Couple Builds Home for $10,000 Made Entirely From Reclaimed & Recycled Goods
I’d wager that most of us occasionally feel as though the pace of modern life has gotten a bit too hectic. Dire headlines and 24-hour news cycles, strained budgets and stagnating wages, 60-hour work weeks and sketchy sleep cycles — it can all seem too much, can’t it?
Of course, few of us ever do anything about it. We simply continue on with our hectic schedule, whiling our lives away little bit by little bit.
Or perhaps I should say that most of us do. Milwaukee, Wisconsin, couple Taylor and Steph Bode made about as big a break with modern society as I can imagine.
“Steph and I were 25 years old and fantasized about experiencing a simpler life, the whole Walden Pond, slowing down, and reconnecting with nature idea,” Taylor told the Daily Mail.
“We also believed in the potential of a minimalist, self-sufficient, environmentally conscious approach to architecture and lifestyle, particularly as a solution for low-cost housing in critically impoverished parts of the world.”
So in 2014, the couple decided to build their own house. Nothing surprising there, plenty of people have rolled up their sleeves and erected a roof over their heads.
What was fascinating about the Bode’s approach was the way in which they went about it. The couple built their 560-square-foot home entirely out of recycled materials and with no connection to public utilities.
They scavenged for discarded tires, bottles, lumber, windows, and furniture. By burying several specific walls deep into the earth, they were able to keep the temperature inside relatively stable year-round, relying only on solar energy for heat.

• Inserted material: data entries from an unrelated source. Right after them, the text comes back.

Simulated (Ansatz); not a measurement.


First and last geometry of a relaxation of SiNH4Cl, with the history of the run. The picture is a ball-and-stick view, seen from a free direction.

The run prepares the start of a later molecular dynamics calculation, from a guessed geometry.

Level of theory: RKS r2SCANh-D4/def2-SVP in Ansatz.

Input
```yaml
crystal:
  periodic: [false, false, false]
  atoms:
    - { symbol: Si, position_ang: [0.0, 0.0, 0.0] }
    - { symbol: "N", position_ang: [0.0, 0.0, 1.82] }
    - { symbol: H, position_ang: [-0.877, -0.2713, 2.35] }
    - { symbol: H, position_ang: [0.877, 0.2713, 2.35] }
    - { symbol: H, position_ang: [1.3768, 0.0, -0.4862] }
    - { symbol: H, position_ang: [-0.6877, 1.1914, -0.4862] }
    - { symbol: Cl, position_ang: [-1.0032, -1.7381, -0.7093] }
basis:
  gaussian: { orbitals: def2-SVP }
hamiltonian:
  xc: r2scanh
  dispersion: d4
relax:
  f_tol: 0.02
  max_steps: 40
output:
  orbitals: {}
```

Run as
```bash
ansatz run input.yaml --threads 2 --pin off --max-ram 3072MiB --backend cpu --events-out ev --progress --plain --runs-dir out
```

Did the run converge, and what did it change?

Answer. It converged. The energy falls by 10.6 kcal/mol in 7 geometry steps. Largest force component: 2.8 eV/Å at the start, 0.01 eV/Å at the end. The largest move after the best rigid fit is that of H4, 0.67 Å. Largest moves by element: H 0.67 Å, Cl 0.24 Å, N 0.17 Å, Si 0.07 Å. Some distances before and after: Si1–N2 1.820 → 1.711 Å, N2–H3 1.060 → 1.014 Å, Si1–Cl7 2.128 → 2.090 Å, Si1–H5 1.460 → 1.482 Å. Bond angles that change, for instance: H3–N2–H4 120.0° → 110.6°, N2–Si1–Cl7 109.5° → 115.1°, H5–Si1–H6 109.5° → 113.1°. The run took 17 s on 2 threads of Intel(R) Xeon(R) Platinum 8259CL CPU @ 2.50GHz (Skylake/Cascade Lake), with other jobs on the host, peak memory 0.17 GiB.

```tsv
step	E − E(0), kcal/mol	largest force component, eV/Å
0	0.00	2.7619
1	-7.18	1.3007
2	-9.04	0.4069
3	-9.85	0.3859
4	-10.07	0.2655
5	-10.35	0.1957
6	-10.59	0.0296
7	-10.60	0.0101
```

Solar and wind power also provide them with electricity. Even the floor is natural — a blend of clay, sand, straw, and water that they then coated with hemp oil to make it more solid.
There’s definitely an ideological bent to the Bode’s innovation. “Living in a passive-solar, earth-sheltered home has a way of forcing a direct connection with diurnal rhythms and the processes of nature,” Taylor said.
“You acutely observe the sun moving across the sky each day from east to west, with the penetration of direct solar gain increasing as the days get shorter and the temperatures colder.
“In a world where we often struggle to see beyond the screen of our smartphone or tablet, living in an earthship-style house offers a constant reminder that land and nature is our life-supporting community, one in which we are privileged to be a part of.”
That’s all well and good, but for many overworked and cash-strapped people, the biggest draw may well be the house’s price. Taylor and Steph built the whole thing for a mere $10,000.